But doesn’t it seem likely that the self-esteem problems caused by harsh spanking would contribute to a country’s malaise, if it was widespread? I thought that was one argument for why we aren’t supposed to discipline that way, because it just doesn’t make for healthy adults – wouldn’t a lot of unhealthy adults lead to an unhealthy nation?
I’m not talking about outright abuse per se, because I know that does cross socio-economic lines. Seems like there are probably limits even in places where spankings and beatings are common.
Or maybe I’m just thinking of a stereotype, poor parents screaming and yelling (and hitting) in an out-of-control manner, while wealthy parents have nannies to help with the kids so they don’t lose it and can stay calm.
Because what keeps me calm with my children isn’t that I’m a better person or anything; it’s just having the time and money to deal with my kids’ misbehavior (and a value system that says I need to do so calmly).

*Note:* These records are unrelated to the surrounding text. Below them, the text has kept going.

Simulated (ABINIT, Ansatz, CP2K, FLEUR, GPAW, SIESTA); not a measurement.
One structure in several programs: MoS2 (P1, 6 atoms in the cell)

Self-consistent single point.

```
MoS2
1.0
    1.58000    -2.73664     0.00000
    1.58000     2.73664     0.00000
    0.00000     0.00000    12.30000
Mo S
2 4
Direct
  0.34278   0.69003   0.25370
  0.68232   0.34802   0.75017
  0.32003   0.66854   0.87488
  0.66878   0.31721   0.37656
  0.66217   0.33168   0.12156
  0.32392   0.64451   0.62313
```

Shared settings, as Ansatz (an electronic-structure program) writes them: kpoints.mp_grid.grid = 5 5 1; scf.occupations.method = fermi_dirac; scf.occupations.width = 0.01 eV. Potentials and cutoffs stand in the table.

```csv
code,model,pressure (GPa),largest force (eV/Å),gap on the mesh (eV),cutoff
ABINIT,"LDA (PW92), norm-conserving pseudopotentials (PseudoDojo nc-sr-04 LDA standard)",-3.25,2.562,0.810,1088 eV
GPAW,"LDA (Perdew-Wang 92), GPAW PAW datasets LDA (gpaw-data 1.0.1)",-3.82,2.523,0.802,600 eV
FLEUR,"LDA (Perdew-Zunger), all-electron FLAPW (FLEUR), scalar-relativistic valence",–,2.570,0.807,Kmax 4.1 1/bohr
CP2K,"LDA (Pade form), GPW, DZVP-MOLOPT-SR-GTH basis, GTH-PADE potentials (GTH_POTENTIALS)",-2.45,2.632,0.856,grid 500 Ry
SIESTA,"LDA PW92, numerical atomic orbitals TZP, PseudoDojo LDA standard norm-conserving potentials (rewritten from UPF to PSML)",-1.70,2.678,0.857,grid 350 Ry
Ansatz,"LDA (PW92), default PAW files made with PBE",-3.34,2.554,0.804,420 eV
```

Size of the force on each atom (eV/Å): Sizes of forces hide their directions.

Like yesterday, when my son pitched a fit in a store. If I was a working mother who didn’t have time to deal with it because I had to be somewhere or get fired, I bet I would be more likely to use a discipline shortcut, i.e. a smack, to get him to comply. But because we didn’t have to be anywhere, I could just out-wait his fit, calmly. The pressure’s off me.
I dunno, I just wonder.
Funny coincidence, last night I was talking to a friend about some parenting classes she’s teaching. I believe it’s part of a University research project - my friend is part of a group reaching out to Spanish-speaking families to offer alternatives to spanking. And it’s a whole program, not just “Hey, don’t hit your kid”; it’s a set of practices. So she and I got to talking about it, and apparently parents in Puerto Rico hit their children a lot.